As a Product Manager, you develop user flows to chart how customers move from signup to successfully using your SaaS product. Your colleagues in Customer Success are doing the same thing — mapping a flow of customer milestones to success.
But “success” can mean different things to PMs and CSMs. And, while both teams employ user flows (or customer journeys), what they put on them are very different, reflecting their very different goals.
You are responsible for making the product functionally work, with enough awesome UX so it’s relatively intuitive for the customer to use. For your team, “success” often means that the product works. It does what it says it will do, and does it well.
Customer Success is responsible for helping customers use the product to achieve their desired outcome. Most of the time, that desired outcome isn’t in the product – it’s outside of it. For example, if I purchase a budgeting app, my desired outcome is to save enough money to sun myself on a Caribbean beach, with a good-looking server to bring me fruity drinks with umbrellas in them. The Customer Success manager’s job is to get me there.

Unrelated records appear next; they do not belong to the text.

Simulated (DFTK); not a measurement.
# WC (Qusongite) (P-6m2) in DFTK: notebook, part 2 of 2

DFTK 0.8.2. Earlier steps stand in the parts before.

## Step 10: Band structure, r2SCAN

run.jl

You might say it’s a conflict between focusing on the world inside the product and the wide, wide world outside of it.
And that conflict can bring about a deep divide between Product and Customer Success.
Yet, we’re all working towards the same goal: Creating a product people love, need and want more of.
What if you were to bring both user flows together, so the functionality inside the product meets the desired outcomes outside of the product?